A cultural sequence of western coastal French Guiana from 5000 BP to present

Martijn M. van den Bel
01 January 2015
Website of the publisher

Stratigraphic archaeological research in French Guiana is barely 50 years old and has been conducted primarily in the coastal zone, stretching approximately between 5 and 50 kilometres from the Atlantic coast to the Precambrian Shield. This bias, mainly caused by means of modern infrastructure, has sketched an archaeological record concerning pre-Columbian French Guiana focussing on the Late Ceramic Age (AD 900-1500) of Cayenne Island as well as the western Holocene coastal plains. The present study contains the results of six archaeological investigations, conducted from a compliance archaeological perspective, in order to enhance our knowledge of the afore-mentioned coastal area. It not only presents us with fresh archaeological data on the (Late) Archaic and Early Ceramic Age, a hiatus that is now partially filled up, but also sheds new light on the Late Ceramic Age of this specific region concerning funerary rites, ceramic series and subsistence economy.
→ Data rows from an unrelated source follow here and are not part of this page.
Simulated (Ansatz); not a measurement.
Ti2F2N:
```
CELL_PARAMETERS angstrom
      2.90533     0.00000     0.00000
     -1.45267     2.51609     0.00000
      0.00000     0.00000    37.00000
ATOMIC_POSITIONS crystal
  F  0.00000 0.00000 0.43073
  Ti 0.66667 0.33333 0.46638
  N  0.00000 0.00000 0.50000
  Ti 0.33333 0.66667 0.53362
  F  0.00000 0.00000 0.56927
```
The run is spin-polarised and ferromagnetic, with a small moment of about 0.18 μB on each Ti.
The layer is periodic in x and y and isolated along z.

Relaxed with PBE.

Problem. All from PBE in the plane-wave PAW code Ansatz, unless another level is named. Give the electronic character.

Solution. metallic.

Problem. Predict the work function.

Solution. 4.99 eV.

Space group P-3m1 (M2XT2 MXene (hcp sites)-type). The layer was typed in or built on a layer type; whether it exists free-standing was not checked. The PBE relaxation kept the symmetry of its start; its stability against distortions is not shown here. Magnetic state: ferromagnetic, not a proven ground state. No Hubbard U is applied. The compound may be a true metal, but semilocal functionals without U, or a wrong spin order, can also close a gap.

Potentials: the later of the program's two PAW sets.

Martijn van den Bel studied History and Archaeology of Indigenous America at Leiden University and graduated in 1995 with an ethnoarchaeological study on the Palikur potters of French Guiana. Currently he works as a project leader for Inrap in French Guiana. He carries out compliance archaeological research in the French Guiana and the French Lesser Antilles. Next to archaeology, Martijn is interested in the early history of the Guianas and the Lesser Antilles, notably the encounter between Amerindians and Europeans during the 16th and 17th century, resulting in various publications.